1. A method for etching a hard mask, the method comprising:

providing a semiconductor substrate having a polysilicon layer thereon;

forming a dielectric layer on said polysilicon layer;

forming a photoresist layer on said dielectric layer;

providing a mixing gas with a hydrocarbon/fluorine ratio as an etchant; and

etching said dielectric layer by way of using said photoresist layer as an etching mask and said etchant to form a hard mask with a trapezoid profile.

2. The method according to claim 1, wherein said dielectric layer comprises an oxide layer.

3. The method according to claim 1, wherein said mixing gas with said hydrocarbon/fluorine ratio comprises a CH2F2.

4. The method according to claim 1, wherein the width of said trapezoid profile of said hard mask is determined by way of using the content of said mixing gas with said hydrocarbon/fluorine ratio.

5. A method for etching a polysilicon layer, the method comprising:

providing a semiconductor substrate having a first dielectric layer thereon;

forming a polysilicon layer on said first dielectric layer;

forming a second dielectric layer on said polysilicon layer;

forming a photoresist layer on said second dielectric layer;

providing a mixing gas with a carbon/fluorine ratio and a hydrocarbon/fluorine ratio as an etchant;

etching said second dielectric layer by way of using said photoresist layer as an etching mask and said etchant and over etching said polysilicon layer until a predetermined thickness, so as to form a hard mask with a trapezoid profile;

tripping said photoresist layer; and

etching said polysilicon layer by way of using said hard mask as an etching mask to form a polysilicon region on said first dielectric layer.

6. The method according to claim 5, wherein said first dielectric layer comprises an oxide layer.

7. The method according to claim 5, wherein said second dielectric layer comprises an oxide layer.

8. The method according to claim 5, wherein said mixing gas with said carbon/fluorine ratio comprises a C2F6.

9. The method according to claim 5, wherein said mixing gas with said hydrocarbon/fluorine ratio comprises a CH2F2.

10. The method according to claim 5, wherein the width of said trapezoid profile of said hard mask is determined by way of using the content of said mixing gas with said hydrocarbon/fluorine ratio.

11. A method for controlling the width of a plurality of poly-gates, the method comprising:

providing a semiconductor substrate having a gate oxide layer thereon;

forming a polysilicon layer on said gate oxide layer;

forming a dielectric layer with a first thickness on said polysilicon layer;

forming a plurality of photoresist layers on said dielectric layer;

providing a mixing gas with a CH2F2 as an etchant;

etching said dielectric layer by way of using said plurality of photoresist layers as a plurality of etching masks and said etchant and over etching said polysilicon layer until removing a second thickness of said polysilicon layer, so as to form a plurality of hard masks with a trapezoid profile, wherein the critical dimension of said plurality of poly-gate are controlled by way of the width of said trapezoid profile of said plurality of hard masks;

tripping said plurality of photoresist layers;

etching said polysilicon layer by way of using said plurality of hard masks as a plurality of etching masks to form a plurality of polysilicon region on said gate oxide layer; and

removing said plurality of hard masks to form said plurality of poly-gates.
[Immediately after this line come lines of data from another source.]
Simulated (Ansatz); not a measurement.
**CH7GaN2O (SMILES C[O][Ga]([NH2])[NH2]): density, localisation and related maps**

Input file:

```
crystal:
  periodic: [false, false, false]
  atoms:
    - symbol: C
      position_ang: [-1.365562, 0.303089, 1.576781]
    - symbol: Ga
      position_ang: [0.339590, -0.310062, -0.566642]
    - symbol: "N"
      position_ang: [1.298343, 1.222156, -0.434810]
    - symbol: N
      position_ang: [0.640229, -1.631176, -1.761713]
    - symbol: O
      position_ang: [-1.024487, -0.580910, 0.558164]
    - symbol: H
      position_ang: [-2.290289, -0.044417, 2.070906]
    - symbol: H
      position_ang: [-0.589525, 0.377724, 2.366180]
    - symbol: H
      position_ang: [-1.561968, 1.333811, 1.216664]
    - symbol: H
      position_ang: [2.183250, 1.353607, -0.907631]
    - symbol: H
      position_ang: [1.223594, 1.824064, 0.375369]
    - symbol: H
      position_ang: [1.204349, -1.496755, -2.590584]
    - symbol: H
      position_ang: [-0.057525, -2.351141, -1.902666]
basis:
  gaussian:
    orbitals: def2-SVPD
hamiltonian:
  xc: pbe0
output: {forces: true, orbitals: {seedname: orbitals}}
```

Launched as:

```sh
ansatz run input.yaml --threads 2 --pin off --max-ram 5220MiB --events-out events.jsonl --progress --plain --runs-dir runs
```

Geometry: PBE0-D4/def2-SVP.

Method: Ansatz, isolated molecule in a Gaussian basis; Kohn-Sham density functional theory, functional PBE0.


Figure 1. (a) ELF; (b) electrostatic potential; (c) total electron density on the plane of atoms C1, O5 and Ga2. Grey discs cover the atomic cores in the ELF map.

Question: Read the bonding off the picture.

12. The method according to claim 11, wherein said dielectric layer comprises an oxide layer.

13. The method according to claim 11, wherein said second thickness is about a half of said first thickness.

14. The method according to claim 11, wherein the width of said trapezoid profile of said plurality of hard masks are determined by way of using the content of said mixing gas with said CH2F2.

15. A method for controlling the width of a plurality of poly-gates, the method comprising:

providing a semiconductor substrate having a gate oxide layer thereon;

forming a polysilicon layer on said gate oxide layer;

forming an oxide layer with a first thickness on said polysilicon layer;

forming a plurality of first photoresist layers and a plurality of second photoresist layers on said oxide layer, wherein said plurality of first photoresist layers are located on an isolating region and said plurality of second photoresist layers are located on a dense region;

providing a mixing gas with a CH2F2 and a C2F6 as an etchant;

etching said oxide layer by way of using said plurality of first photoresist layers and said plurality of second photoresist layers as a plurality of etching masks and said etchant and over etching said polysilicon layer until removing a second thickness of said polysilicon layer, so as to form a plurality of first hard masks with a trapezoid profile on said isolating region and a plurality of second hard masks with a trapezoid profile on said dense region, wherein the widths of said trapezoid profile of said plurality of first hard masks and said plurality of second hard masks are determined by way of using the content of said CH2F2 of said mixing gas to control the critical dimension of said plurality of said poly-gates;

tripping said plurality of first photoresist layers and said plurality of second photoresist layers;

etching said polysilicon layer by way of using said plurality of first hard masks and said plurality of second hard masks as a plurality of etching masks to form a plurality of first polysilicon regions on said isolating region and a plurality of second polysilicon regions on said dense region; and

removing said plurality of first hard masks and said plurality of second hard masks to form said plurality of first poly-gates on said isolating region and said plurality of second poly-gates on said isolating region.

16. The method according to claim 15, wherein said second thickness is about a half of said first thickness.